Caroline Little
It’s been 18 years since I first stepped into a classroom and tried to figure out how to best engage my students, “Bonjour tout le monde! Je suis votre nouvelle prof de français!” A few years ago I realized that I was at a pivotal point of my teaching career, I could either continue to do things the way that I had been for over a decade and remain on the path of the known, or my students and I could embark on a journey to satiate our curiosity, and hopefully, light the fires of empowerment inside us both.
Bringing an explorer mindset into my French classes has revitalized my classroom and my teaching in ways that I never before thought possible. My classes no longer feel like they are siloed into the realms of verb conjugation and rote memory. Instead, we use the language to make connections to our world on the local and global scale. As we study the environment and geography of France and Minnesota one student inquired about recycling in French schools, which started a flurry of discussion as questions like, “Do French schools put the same emphasis on recycling that we do? Why or why not? Is it different if the school is urban or rural? Can they recycle different things in Europe than we do here?”
Many people assume that when you teach a world language that these connections just happen, but simply learning a new word for bread does not in itself expand our students world view. Instead, by cultivating the explorer mindset in both my students and myself, we have been able to dig deeper and examine not just our place in this great cosmos, but also how what we do affects the world we live in.
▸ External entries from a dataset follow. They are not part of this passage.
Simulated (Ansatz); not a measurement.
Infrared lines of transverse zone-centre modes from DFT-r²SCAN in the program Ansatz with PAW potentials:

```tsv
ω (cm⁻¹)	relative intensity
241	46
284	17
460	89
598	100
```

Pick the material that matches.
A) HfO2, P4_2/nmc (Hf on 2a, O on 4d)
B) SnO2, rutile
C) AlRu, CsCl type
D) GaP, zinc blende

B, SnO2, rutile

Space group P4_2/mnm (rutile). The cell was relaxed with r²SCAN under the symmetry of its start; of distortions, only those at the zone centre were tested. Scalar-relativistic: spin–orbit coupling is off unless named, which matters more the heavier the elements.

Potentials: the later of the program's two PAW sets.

We look up at the stars now. After the super blood wolf moon students wanted to talk about seeing “l’éclipse lunaire”, especially how it was easier for some than others. This launched a discussion about light pollution which prompted several students to wonder what can be done to stop “la pollution lumineuse” in their neighborhoods.
Because bringing explorer mindset into our classrooms means getting our students to see our subject in the same way that the first pioneers viewed the night sky, with a combined mixture of wonderment, adventure and inquiry; while giving them the tools to solve the problems that matter to them.